Only four months after declaring victory in Iraq and unveiling the ‘Road Map’ for the Middle East, the best laid plans of U.S. imperialism for the region have gone awry. Facing increased instability in Iraq and almost daily attacks on U.S. troops, the Bush administration is desperate to hold together some semblance of a “peace plan” in the Middle East.
One of the key aims of the ‘Road Map’ from the onset was to obscure the facts on the ground, and to distract from the ongoing consolidation of the Zionist colonial-settler project. The facts have included six “targeted elimination” attacks against Palestinians in the last two weeks of August, killing 15, including an 11 year-old girl. The Israeli government’s cabinet has defended these attacks as part of “all-out war” against the Hamas militant group, which claimed responsibility for an August 19 suicide bombing in Jerusalem that killed 21 people. This “all-out war” is one Israel is waging against militant factions of all stripes, and Sharon and Bush continue to pressure the Palestinian Authority to help them wage it, increasing factional tension within the Palestinian camp.
While the ‘Road Map’ has dominated international discourse and debate over the past months, the construction of a “security fence” across the West Bank has continued unabated. The fence, mind you, is electrified and up to 8 metres high in places, and is more accurately called the Apartheid wall. The wall amounts to a massive land grab by Israel, as it is being built on the Palestinian side of the ‘Green line’, the border established by Israel in 1949.

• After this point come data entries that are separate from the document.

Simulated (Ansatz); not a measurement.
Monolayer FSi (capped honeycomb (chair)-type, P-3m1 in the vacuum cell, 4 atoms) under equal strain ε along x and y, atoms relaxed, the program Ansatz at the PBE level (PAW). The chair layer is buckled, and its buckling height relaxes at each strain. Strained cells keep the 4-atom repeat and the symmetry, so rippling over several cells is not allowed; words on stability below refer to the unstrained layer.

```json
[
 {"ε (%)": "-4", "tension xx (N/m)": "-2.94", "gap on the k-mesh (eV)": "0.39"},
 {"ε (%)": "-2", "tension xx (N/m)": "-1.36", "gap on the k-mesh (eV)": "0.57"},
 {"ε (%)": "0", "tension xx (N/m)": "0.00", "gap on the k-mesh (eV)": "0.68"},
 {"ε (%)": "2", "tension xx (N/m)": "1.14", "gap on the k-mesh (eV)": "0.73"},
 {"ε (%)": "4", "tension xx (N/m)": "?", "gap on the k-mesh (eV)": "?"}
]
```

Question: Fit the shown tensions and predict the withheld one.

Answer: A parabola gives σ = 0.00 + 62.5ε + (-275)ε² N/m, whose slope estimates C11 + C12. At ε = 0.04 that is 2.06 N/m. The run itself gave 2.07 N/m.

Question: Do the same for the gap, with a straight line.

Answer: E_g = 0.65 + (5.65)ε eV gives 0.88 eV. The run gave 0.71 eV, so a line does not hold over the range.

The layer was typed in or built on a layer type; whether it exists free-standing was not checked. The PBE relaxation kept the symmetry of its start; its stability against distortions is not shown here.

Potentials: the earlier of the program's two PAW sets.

By the level of violence in recent weeks alone it would seem absurd to speak about a peace plan being implemented. The ‘Roadmap’, however, was never really intended as a “peace” plan, but rather as an imperialist plan to strengthen the strategic interests of the United States in the region and, most importantly, to end the Palestinian resistance –to quell the second Palestinian Intifada which began on September 28, 2000.
On April 30, 2003, still triumphant after the “fall of Baghdad”, the U.S. administration unveiled the ‘Road Map’, a plan endorsed by the quartet of the United States, the European Community, Russia, and the United Nations. The plan called for a “final and comprehensive settlement” to the conflict by 2005, and a Palestinian state that was to be “independent, democratic & viable”.
Much like the Oslo accords signed in 1993, the promise of statehood at some future date is being dangled, while the conditions necessary for an independent and viable state are systematically eroded. During the Oslo process, for instance, the number of illegal settlements in the West Bank and Gaza more than doubled. Similarly, in May of this year the Sharon government made a big show of tearing down a couple of scarcely populated outposts in the occupied territories, while construction continued on other fortified settlements and settler-only roads.
We should note also that this latest U.S. plan for the Middle East appeared to have broad, multi-lateral backing. During the build-up to the war on Iraq, some argued that the problem was the United States’ unilateral stance, its willingness to act alone (or with only Great Britain’s support) in implementing regime change. Having the United Nations or European Community sign-on, however, does not make an intervention progressive. Both these multi-lateral bodies are arenas in which imperial powers are dominant, and in which they fight it out for influence in global affairs. France and Russia refused to vote in the United Nations Security Council for the war on Iraq before it happened, but immediately afterwards they voted to sanction the U.S.-U.K. occupation and now propose a greater U.N.-role in occupying Iraq.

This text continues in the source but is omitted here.